It was precisely Sparta's insistence on education for all citizens that struck a chord with many of the Athenian intellectual elite. The Athenian political philosophers admired Sparta for requiring citizens' children to go to school. Even Aristotle, otherwise a severe critic of Sparta, admired the obligatory nature of the Spartan agoge. 

This would hardly have been the case if the Spartan agoge had failed to deliver a standard of education better than what was the norm (not for the elite but for the average citizen) in Athens.  In other words, while the Spartan agoge might not have taught youth up to the same standards as the rich could obtain with their tutors and coaches, it did deliver a standard equal or better -- yet more broadly and consistently -- to the basic Athenian education.

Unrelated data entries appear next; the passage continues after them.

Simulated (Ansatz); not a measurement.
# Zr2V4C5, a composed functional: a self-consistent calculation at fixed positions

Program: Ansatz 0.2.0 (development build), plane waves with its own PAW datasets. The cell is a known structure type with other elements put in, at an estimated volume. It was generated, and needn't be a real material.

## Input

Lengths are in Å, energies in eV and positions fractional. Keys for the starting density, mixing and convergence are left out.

That "basic education" included "basic literacy (and possibly numeracy), music, and physical education." (2)  Musical education included both singing, dancing and playing the lyre and bagpipes. Physical education included running, long-jumping, javelin, boxing, and wrestling.  All these skills are patently evident in Sparta based on the records we have both of the festivals in which the children participated and based on Sparta's performance at the pan-Hellenic games. 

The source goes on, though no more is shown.